[External] : Re: Virtual thread memory leak because TrackingRootContainer keeps threads

robert engels robaho at icloud.com
Fri Aug 2 14:58:28 UTC 2024


Sorry to keep this thread going but in reviewing my test results I think this capability is now dangerous, as I related to the Thread.stop(). It is going to be the same issue. 

A lot of native resource backed objects have Java shadows with finalizers / reference queues. If the referenced are released without traveling up the stack the program/system can be in an inconsistent state. 

Take for instance a file system lock file that is removed on finalization. This would be removed allowing other processing to continue even though the locking process never completed nor rolled back.

Maybe you could argue it is a bad design to do this but I think the pattern with Cleaners, etc is fairly pervasive. 

By releasing the objects program order guarantees are broken - I don’t think it is valid to do this - especially concerning try/finally. 

As I also said you could maybe be very tricky and just release the memory but that isn’t what is happening here. It is collecting the objects which allows side effects through finalization and reference queues. 

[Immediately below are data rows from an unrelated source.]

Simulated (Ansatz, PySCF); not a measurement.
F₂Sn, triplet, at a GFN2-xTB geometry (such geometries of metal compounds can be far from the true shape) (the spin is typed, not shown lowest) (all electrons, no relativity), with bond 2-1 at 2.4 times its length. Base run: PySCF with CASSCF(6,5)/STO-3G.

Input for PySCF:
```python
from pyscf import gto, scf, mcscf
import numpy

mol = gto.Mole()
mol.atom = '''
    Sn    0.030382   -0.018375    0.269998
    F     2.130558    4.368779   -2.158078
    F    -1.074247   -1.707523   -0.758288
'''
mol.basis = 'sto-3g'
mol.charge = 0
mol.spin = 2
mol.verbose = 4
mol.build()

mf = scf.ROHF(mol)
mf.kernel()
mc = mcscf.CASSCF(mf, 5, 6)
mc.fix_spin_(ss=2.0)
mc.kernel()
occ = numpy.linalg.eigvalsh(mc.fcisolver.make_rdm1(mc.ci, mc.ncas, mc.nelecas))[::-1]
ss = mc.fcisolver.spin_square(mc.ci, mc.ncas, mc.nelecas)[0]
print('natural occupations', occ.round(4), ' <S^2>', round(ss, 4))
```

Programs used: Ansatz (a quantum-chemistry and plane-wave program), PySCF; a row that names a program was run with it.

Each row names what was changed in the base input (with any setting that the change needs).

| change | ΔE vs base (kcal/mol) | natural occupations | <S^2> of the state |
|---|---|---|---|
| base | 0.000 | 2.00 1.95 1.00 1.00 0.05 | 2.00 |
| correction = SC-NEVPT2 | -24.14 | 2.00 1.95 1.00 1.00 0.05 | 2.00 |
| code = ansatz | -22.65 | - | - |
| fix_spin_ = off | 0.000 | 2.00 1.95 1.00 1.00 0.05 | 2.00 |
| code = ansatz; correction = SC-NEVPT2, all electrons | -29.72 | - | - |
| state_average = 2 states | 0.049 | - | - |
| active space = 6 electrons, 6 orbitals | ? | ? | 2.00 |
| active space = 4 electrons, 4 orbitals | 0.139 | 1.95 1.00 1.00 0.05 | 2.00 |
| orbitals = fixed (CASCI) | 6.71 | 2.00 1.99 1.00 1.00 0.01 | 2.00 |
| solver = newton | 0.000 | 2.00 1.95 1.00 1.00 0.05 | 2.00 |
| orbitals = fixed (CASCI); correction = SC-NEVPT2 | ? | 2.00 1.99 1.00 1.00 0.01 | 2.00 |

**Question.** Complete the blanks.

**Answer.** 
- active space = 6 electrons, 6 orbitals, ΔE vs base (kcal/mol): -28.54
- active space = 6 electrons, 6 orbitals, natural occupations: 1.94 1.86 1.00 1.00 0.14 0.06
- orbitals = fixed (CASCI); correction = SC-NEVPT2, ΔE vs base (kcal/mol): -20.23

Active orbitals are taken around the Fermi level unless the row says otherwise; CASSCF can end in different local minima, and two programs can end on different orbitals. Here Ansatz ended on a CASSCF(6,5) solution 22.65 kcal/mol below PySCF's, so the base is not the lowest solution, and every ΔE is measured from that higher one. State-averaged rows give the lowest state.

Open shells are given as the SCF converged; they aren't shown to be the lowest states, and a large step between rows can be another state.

> On Aug 1, 2024, at 11:39 PM, Robert Engels <rengels at ix.netcom.com> wrote:
> 
> Chance. Sorry mobile with old eyes.
> 
>> On Aug 1, 2024, at 5:21 PM, robert engels <robaho at icloud.com> wrote:
>> 
>> Absence of memory leaks means a better change of the lifecycle management being correct.
>> 
>>>> On Aug 1, 2024, at 4:55 PM, Ron Pressler <ron.pressler at oracle.com> wrote:
>>> 
>>> 
>>> 
>>>>> On 1 Aug 2024, at 20:04, Robert Engels <robaho at icloud.com> wrote:
>>>> 
>>>> 
>>>> I find memory leaks - or lack there of - a decent check of correctness. With this VT change, that will no longer be the case.
>>> 
>>> If you find memory leaks an aid to debugging, by all means track all of your threads.
>>> 
>>>> 
>>>> I also don’t like reviewing a piece of code - consumer() in this case - and having to determine if it is correct based on a system property value. This seems against Java’s explicitness (although I realize some system properties already alter behavior greatly).
>>> 
>>> It is not. Whether and when objects are collected is also subject to GC selection. One of the GCs in the JDK never collects any object.
>>> 
>>> But it seems to me that all you’re doing is using an implementation detail as an aid to debugging the code, and that’s fine.
>>> 
>>> 
>>>> 
>>>> As an aside, based on your previous comments, it is curious that the objects are not collected in A. It is in the same state as B - the system knows that queue.take() can never advance - so if the references are not being held by stack entries then they should be collected, right - regardless that a Thread is a GC root?
>>> 
>>> Let’s forget about roots. Roots are an implementation detail of the GC, and even the same GC can treat different objects as roots or not depending on the type of the collection. What matters is whether or not an object is reachable. Well, platform threads do happen to be roots and that’s why they’re always considered reachable, but that’s not the point. What matters to the purpose of understanding the behaviour is that all platform threads are always considered reachable.
>>> 
>>> Now, if a thread is reachable, it is much harder to prove that it is, indeed, stuck forever (e.g. you can obtain a reference to it and interrupt it). The simple proof that a thread is stuck forever is that it is blocked unreachable, because if it is unreachable it is neither currently scheduled nor can it ever be unblocked (or interrupted) because to unblock (or interrupt) a thread, you need a reference to it.
>>> 
>>> Because a platform thread is reachable, the VM cannot prove that it’s stuck forever, and so it assumes it could continue, and if it can continue, then it may access certain references on the stack, so they’ll be considered live.